CHINESE conglomerate Citic, in a bid to move into the fast-growing environmental-protection sector in China, is partnering American private-equity firm KKR to buy at least a majority stake in wastewater treatment firm United Envirotech Ltd (UEL).

The offer to buy the shares of the Singapore mainboard-listed firm at S$1.65 a share in cash - a premium of 12.6 per cent over its last transacted price of S$1.465 on Nov 6 - values UEL at about S$1.9 billion.

With this, Citic will become the controlling shareholder of UEL; KKR, now the single largest shareholder, will slip into second place.

Citic, which will extend a loan of S$1.27 billion to fund the special-purpose vehicle used for this acquisition, plans to use the firm as a flagship unit in the water and wastewater treatment business.

Its vice-chairman and president Wang Jiong said: "Our investment in UEL provides us a strong platform to develop in China's water and wastewater treatment sector. Environmental protection is a top priority for China, and Citic foresees not only commercial opportunity, but also societal benefit from this investment."

UEL provides membrane-based water and wastewater-treatment solutions to businesses in China's chemical, petrochemical and industrial parks.

The deal includes an offer to KKR for its convertible bonds worth S$44 million and due in 2016, representing about 10.2 per cent of the enlarged share capital of UEL. KKR had on Tuesday exercised its right to convert another US$18.7 million into new shares, boosting its post-conversion stake in UEL to 29.7 per cent.

With KKR's stake and commitments from UEL's chief executive officer Lin Yucheng, its chief investment officer Pan Shuhong and independent shareholders, the offer has already secured support representing 51 per cent of UEL's share capital.

After the close of the offer for the shares and the convertible bonds, Citic and KKR will also subscribe for between 30.3 million and 90.9 million new UEL shares at S$1.65 apiece. The funds will be used in case holders of the firm's medium-term notes decide to redeem their bonds with the change in control of the firm, and for the acquisition of wastewater treatment plants and working capital.
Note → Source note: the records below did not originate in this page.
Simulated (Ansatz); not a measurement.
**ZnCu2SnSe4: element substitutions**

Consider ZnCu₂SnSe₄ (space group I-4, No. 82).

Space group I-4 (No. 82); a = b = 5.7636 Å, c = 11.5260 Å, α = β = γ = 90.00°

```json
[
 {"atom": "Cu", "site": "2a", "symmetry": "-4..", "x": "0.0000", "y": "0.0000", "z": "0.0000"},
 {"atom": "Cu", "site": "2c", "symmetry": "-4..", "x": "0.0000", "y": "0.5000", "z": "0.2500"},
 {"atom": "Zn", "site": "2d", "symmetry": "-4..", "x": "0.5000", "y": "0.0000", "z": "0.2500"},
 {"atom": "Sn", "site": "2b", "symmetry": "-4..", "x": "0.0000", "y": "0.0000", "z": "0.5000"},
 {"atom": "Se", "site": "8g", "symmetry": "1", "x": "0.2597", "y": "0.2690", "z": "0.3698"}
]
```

All told, if the placement is approved by UEL shareholders, Citic will end up holding between 50.6 and 67.4 per cent of UEL; KKR will hold between 23.8 and 36.2 per cent, and Dr Lin and Ms Pan will own the balance.

The deal is conditional on the approval of five government agencies in China, which could take four to six months.

The consortium plans to keep UEL listed; this is to allow shareholders to ride on the future growth of the industry, said UEL's executive director Chong Weng Chiew.

There are no plans to introduce changes to the business, although a comprehensive review of UEL will be done after the close of the offer. Dr Chong told reporters on Wednesday that the offer has come at the right time for the firm: "Our industry favours very large players, given the increased participation of state-owned enterprises in this space. They will offer an extensive network in China, and their expertise and track record will be very helpful for our development in future."

There will also be opportunities to tap Chinese onshore financial institutions, which will benefit the firm, given the capital-intensive nature of its business, he added.

The environmental protection industry, with a compounded annual growth rate of more than 15 per cent a year, is one of seven strategic industries the Chinese government is nurturing. Industry players are expecting a wave of investments in environmental-protection projects, as a significant part of the 430 billion yuan earmarked for the sector under China's 12th Five-Year Plan ending next year has not yet been spent.